Sunday, July 27, 2008

Mysterium Coniunctionis, Part 3

Jung's Treatment of Christianity: The Psychotherapy of a Religious Tradition, Murray Stein's book on how the Swiss psychologist Carl Jung (1875-1961) applied his theory of the unconscious to healing the "mind" of the Christian church, shows that Jung (though he was a Protestant) felt the Roman Catholic dogma of the bodily assumption into heaven of Mary, the mother of Jesus, augured a healing of the contemporary church.

This is installment three in my Mysterium Coniunctionis series about this subject.

In 1950, Pope Pius XII issued a papal bull, Assumptio Mariae, the Assumption of Mary, declaring that the "Mother of God," the Virgin Mary, has not only gone to heaven in soul and spirit, but also in body as well. For a physical body to enter heaven, even the body of the most holy human personage ever born, represented earth-shaking news among Catholics ... even if the idea of the bodily assumption of Mary had been talked about behind theological hands for decades. The general thrust of Christian doctrine had for centuries been opposed to the notion that anything as base and corrupt as physical matter had no place in heaven, and Mary's body was made of physical matter like everyone else's.

To Jung, the relegation of physical matter to the dustbin of reality was a sign of the traditional church's having split life into two ostensibly severable parts, the spiritual and the physical, and then relegated one of the parts to nothingness. The spiritual half had its real home with the Trinitarian God-in-Three-Persons, Father, Son, and Holy Ghost. The physical half was identified with all that is potentially base and corrupt, sinful and evil, and was thus to be left behind and discarded.

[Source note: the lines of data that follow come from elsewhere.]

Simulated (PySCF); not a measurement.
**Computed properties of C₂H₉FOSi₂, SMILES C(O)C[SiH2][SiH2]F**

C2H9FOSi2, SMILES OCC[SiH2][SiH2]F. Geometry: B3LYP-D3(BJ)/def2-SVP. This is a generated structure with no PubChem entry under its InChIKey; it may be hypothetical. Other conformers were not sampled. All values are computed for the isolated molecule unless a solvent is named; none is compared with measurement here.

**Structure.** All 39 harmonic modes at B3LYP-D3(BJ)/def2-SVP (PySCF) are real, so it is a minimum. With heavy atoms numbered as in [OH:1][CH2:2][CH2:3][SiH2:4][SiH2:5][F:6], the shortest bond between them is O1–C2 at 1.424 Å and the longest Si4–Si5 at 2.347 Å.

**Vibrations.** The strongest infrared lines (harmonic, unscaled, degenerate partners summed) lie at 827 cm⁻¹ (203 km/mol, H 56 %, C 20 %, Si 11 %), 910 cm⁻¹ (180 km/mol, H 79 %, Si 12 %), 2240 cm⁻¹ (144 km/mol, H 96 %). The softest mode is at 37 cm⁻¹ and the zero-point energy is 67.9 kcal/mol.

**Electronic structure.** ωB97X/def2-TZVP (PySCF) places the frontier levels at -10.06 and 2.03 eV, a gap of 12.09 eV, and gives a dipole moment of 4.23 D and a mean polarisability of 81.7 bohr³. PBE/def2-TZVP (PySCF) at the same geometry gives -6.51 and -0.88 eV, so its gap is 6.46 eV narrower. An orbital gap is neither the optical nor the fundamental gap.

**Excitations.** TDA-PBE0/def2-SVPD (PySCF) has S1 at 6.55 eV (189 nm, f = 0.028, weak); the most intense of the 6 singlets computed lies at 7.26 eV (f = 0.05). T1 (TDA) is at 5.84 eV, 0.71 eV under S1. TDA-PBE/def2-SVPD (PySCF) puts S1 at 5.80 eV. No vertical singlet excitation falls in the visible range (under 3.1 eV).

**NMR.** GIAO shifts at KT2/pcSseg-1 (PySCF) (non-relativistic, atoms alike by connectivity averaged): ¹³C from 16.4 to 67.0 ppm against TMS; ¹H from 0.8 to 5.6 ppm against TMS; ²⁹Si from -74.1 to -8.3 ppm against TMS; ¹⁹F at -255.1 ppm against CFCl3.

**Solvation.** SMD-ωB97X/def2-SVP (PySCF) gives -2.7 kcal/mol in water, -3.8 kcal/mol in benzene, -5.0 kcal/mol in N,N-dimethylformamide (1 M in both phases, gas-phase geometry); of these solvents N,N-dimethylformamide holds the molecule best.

In medieval times the pseudoscience of alchemy — whose stated aim was to achieve the mysterium coniunctionis that would conjoin various base elements such as the metal lead into a "higher" substance such as gold — was a philosophical stand-in, said Jung, for what the Church was carefully leaving out of its belief system. By deprecating the material and physical in favor of the spiritual, taken by itself, Christianity was failing to come to grips with its own "shadow."

In Jung's theory of the mind, the shadow represents those very real aspects of the psyche that contradict what we normally hold dear. For instance, if a man holds the idea of his own masculinity most dear, he carries the mind's intrinsic model for masculinity in his conscious "persona." The mind's equally intrinsic model for femininity is still there in the psyche, but the typical man buries it in his unconscious mind as the "anima." It lurks in the "shadow" of the psychological structure at the center of the field of his conscious awareness. Jung called the center of consciousness the "ego."

The human mind's intrinsic models for various crucial life experiences were, to Jung, the "archetypes" of the psyche's "collective unconscious." These reside deep in the psyche of every human being. Because they come complete with their own intrinsic stores of psychic energy, called the "numen," they are capable of pushing themselves forward into consciousness via coded symbols present in dreams and myths, in imaginings and philosophies, and occasionally in a newly declared Church doctrine.

The new doctrine of the Assumption of Mary was the latter-day realization of one key symbol in the alchemists' vast repertoire of symbols from many centuries before, that of the coniunctio. The coniunctio was the notion of a (successive) rejoining of (multiple) formerly split entities. When lead and other base elements were combined to form gold, that would be an example of the philosophical coniunctio made tangible and complete.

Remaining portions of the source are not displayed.